I wonder if all the major indexing firms are happy with their recent decisions to include China as a major portion of their indexes, given that liquidity in their markets is available only when markets are going up. Just curious, but how in the Wide, Wide World of Sports do you price or even maintain an index if you can’t sell and have daily liquidity and price discovery? If 7% of your index is based on a valuation that is not real, what price do you then base daily liquidity on? The last trade? So the seller gets out at a price that might be significantly higher than what the issue would actually trade at? Who sues whom? Or maybe the issue then trades higher, not lower, so that the seller should have gotten more? Index fund managers have to be pulling their hair out over this one.

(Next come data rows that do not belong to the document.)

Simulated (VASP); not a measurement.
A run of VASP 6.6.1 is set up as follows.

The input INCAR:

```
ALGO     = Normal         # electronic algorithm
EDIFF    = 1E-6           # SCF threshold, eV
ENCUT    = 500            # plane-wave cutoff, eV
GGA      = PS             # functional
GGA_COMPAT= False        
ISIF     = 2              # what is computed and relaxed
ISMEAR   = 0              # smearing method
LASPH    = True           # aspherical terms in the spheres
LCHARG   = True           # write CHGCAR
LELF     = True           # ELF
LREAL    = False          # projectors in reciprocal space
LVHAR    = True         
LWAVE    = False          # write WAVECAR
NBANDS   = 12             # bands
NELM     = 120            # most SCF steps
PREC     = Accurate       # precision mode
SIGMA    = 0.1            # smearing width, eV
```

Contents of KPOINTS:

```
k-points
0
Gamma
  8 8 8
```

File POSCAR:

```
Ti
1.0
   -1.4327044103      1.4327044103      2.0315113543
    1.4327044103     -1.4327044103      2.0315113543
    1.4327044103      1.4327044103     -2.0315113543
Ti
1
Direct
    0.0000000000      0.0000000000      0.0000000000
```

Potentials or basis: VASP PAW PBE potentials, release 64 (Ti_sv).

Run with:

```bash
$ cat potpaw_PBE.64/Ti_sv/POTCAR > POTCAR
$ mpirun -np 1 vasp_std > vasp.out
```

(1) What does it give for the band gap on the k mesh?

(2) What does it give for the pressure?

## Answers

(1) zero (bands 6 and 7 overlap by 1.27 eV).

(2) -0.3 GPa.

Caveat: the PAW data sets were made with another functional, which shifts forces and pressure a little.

Is this collapse of the Chinese market just the result of irrational exuberance, or is there something more fundamental going on? We will have to watch the situation carefully in the coming weeks.
By the way, China is far more critical to the global economy than Greece is. So much so that I recently asked a number of my friends to give me their best thoughts on China. These are experts in markets, demographics, economics, geopolitics, and so on, all with specialties in China. I’ve compiled those thoughts along with my own and those of my co-author, Worth Wray, in an e-book called A Great Leap Forward? You can get it on Amazon, iTunes, and Nook for a mere $8.99. It is an easy read that will give you an understanding of China’s challenges, from the best China experts we could find. Now, let’s talk about where the market is going in the US.

Are We There Yet? Secular Stock Market Cycle Status
By John Mauldin and Ed Easterling

We were both talking about secular bear markets back in 1999 and 2000. It’s been 15 years. Aren’t we there yet? Isn’t the stock market rising?

Of course you’re getting impatient; so are we. When will the stock market shift from secular bear to secular bull – or did it already? The implications are significant. Through much of the 2000s and into the 2010s, individual and institutional investors have weathered quite a storm of low returns and high volatility. Are we done being battered? From today, can you reasonably expect above average secular bull returns like we saw in the 1980s and ’90s … or do we face another decade or longer of below average secular bear returns? [For a 3-minute video explaining the term secular, click this link.]

In short, we use secular to describe a particular valuation environment. If you use valuations as a tool for thinking about cycles, the cycles become much more clear and easily understandable. Simply using price gives you no objective criterion for determining where you are in a long term cycle. Within our longer term secular designations there can be numerous and significant cyclical bull and bear markets, which are determined by price and not valuations.

For years, analysts and pundits throughout the industry have agreed (though it took a number of years for many of them to come around) that the new millennium brought with it secular bear conditions. In the past few years, however, opinions have once again diverged. Notable heavyweights, including Guggenheim Investments, Raymond James, and BofA Merrill Lynch, are on the record that the stock market has now entered a long-term secular bull market. (They are certainly not the only ones, but they do provide nifty charts that make it easy to analyze their thoughts.)

As shown in Figure 1, Guggenheim clearly marks the transition point between the end of the secular bear that got underway in January 2000 and the start of the new secular bull market. They place that transition point at December 2010, so that by their reckoning the secular bear lasted eleven years and produced near zero annualized returns. Then, according to Guggenheim, a new secular bull market was unleashed with New Year 2011.

Figure 1. Guggenheim Secular Bull Started January 2010



From today, can you reasonably expect above-average secular bull returns like we saw in the 1980s and ’90s … or another decade or more of below average secular bear returns?

Now, four years and a cumulative +54% later, the Guggenheim chart appears to lead investors to expect a future of above-average secular bull returns. They are somewhat subtle about it: note the implicit investment advice in the upper-left area of the chart: “Investment strategies that work in bull markets may not be effective in flat or bear markets.”

To continue reading this article from Thoughts from the Frontline – a free weekly publication by John Mauldin, renowned financial expert, best-selling author, and Chairman of Mauldin Economics – please click here.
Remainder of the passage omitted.